The Elementary School project is a symbol of hope for the Princeville community.

“To best serve the people of Princeville, the Elementary School campaign will be a collaborative effort just as the Floodprint plan has been since its inception.” – Chris Canfield

There are many groups involved in this community-led effort.

  • A Conservation Corps North Carolina crew will support implementation of the design plans, including building a trail that will connect the school with the Princeville History Museum. 
  • A Resilience Corps North Carolina member will work with teachers at the school to develop an environmental education curriculum related to water management.
  • Design students from NC State University will collaborate with youth work crews from Conservation Corps NC and local Princeville students in planning and construction.
The Princeville Museum ensures the legacy and rich history of African Americans in Princeville will not be forgotten.

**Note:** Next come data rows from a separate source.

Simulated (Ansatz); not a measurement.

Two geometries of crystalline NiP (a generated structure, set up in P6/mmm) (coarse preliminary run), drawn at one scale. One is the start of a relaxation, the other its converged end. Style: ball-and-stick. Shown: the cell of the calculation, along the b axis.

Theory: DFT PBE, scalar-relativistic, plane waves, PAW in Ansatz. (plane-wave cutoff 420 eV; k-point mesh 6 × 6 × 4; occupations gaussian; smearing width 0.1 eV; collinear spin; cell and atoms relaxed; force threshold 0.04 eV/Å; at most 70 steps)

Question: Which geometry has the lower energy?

This is certainly an ambitious enterprise: one that requires many hands. CTNC is grateful for the partnerships in Princeville helping to build a resilient future together. Investing in North Carolina’s rich African American history through conservation-focused resources will lift up a shared vision we can all be proud to support and carry forward.

COLLABORATIVE PARTNERSHIPS MAKE COMMUNITY-LED CONSERVATION POSSIBLE

The Floodprint plan is the result of years of work among partners with the Town of Princeville, NC State University’s Coastal Dynamics Design Lab, The Conservation Fund, the Upper Coastal Plain Council of Governments and Conservation Trust for North Carolina. This project is made possible with support from Z. Smith Reynolds Foundation and The Duke Energy Foundation. Thank you to these wonderful partners.

Launching the first phase of the Floodprint is made possible by a Resilient Communities Grant from the Resilient Communities Program, a collaboration between Wells Fargo and the National Fish and Wildlife Foundation (NFWF).

We thank these entities for their generous investment and for seeing the crucial need to help communities better prepare for and respond to climate-related natural disasters by investing in green infrastructure.

“This program continues to demonstrate how local communities can use the benefits of natural ecosystems to provide for a more resilient future for our nation,” said Jeff Trandahl, executive director and CEO of NFWF. “The 11 grants we announce in partnership with Wells Fargo will work to build resilience locally, to help communities meet future challenges through natural systems and resources, and will benefit habitats for birds, fish and other wildlife.”

This has been an extraordinary journey over the last few months, but boots are now on the ground implementing the visions of so many that are deeply invested in building a thriving future for all in Princeville. Learn more about this collaborative.

**The views and conclusions contained in this document are those of the authors and should not be interpreted as representing the opinions of the National Fish and Wildlife Foundation or its funding sources. Mention of trade names or commercial products does not constitute their endorsement by the National Fish and Wildlife Foundation or its funding sources.**

A Dedication to Climate Resilience

Championing climate-resilient conservation to achieve statewide systemic change

“A resilient North Carolina is a state where our communities, economies, and ecosystems are better able to rebound, positively adapt to, and thrive amid changing conditions and challenges, including disasters and climate change; to maintain quality of life, healthy growth, and durable systems; and to conserve resources for present and future generations.”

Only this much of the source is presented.